When it comes to trust, language plays a bigger part than we think. Our choice of words can build trust, and can also break trust.
Stay away from trust-breaking language:
judgments: good / bad / wrong
dismissive or final words: not a big deal / irrelevant
assuming anything is obvious
don’t should people
Instead, keep a very open and positive language and ask lots of questions.
4. Make people feel like you’re invested in their success
When you’re invested, you want your mentee to succeed just as much as them.
Express that! Tell them you are their partner in this! It might seem obvious, but showing you want them to win goes a long way.
Think of whatever problem they bring to you as being your own. Think of how you’d solve it and then provide guidance to your mentee to figure it out on their own.
A good mentor is like a compass. They guide you and empower you during your journey, but allow you to walk your own path. — Unknown
Look for ways to help them level up professionally. You build trust by getting your mentees to see new potential in themselves they otherwise may not have.

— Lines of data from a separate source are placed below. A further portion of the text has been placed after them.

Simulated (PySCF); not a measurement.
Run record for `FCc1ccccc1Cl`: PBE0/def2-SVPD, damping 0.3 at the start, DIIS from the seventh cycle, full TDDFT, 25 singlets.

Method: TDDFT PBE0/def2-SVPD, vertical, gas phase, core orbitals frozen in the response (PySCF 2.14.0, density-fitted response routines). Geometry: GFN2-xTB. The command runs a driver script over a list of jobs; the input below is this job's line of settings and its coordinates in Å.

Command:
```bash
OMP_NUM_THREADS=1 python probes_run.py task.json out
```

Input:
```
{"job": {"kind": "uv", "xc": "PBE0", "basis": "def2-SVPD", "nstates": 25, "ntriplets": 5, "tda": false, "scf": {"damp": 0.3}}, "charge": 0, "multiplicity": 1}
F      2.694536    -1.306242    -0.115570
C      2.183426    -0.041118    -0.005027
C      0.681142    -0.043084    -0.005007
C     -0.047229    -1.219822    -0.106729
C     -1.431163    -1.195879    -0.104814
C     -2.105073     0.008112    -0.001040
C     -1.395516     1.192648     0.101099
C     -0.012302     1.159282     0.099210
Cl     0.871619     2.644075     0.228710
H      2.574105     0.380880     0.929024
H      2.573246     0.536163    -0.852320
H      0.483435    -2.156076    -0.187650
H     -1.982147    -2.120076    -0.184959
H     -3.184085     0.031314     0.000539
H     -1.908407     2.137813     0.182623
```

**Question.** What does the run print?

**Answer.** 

Lastly, celebrate their wins and celebrate their growth!
5. Be authentic
Authenticity is a vital factor in trust. When people sense that you’re withholding or concealing something, they’re less willing to make themselves vulnerable and let you help them.
When you are authentic, people are more likely to trust you because they know you have no intention to manipulate them or not have their best interest at heart.
To build a trusting relationship with your mentees, it is important to show them you’re also a human. Don’t be afraid to share your mistakes, and lessons, even if they reveal insecurities.
6. Stay consistent
Acting in a consistent way means aligning our words with our actions and keeping our commitments. That’s what makes us trustworthy people.
To build trust with mentees showing up every time, not canceling last minute, following up, and following through with things discussed in previous sessions should be non-negotiables.
Lastly, steps 1-5 need to be applied again and again with consistency.
If done right, seeing the fruits of your labor as a mentor can be one of the most rewarding experiences. But you can’t do it without a solid foundation of trust.
To build trust with people, follow these steps:
making people feel heard and seen
holding them in unconditional positive regard
be invested in their success
pay attention to your language
These are, from my experience, some of the best ways to build trust.
Now passing the microphone over to you. Have you used any of these techniques? What was your experience? Are there any other methods you’d recommend to help build trust?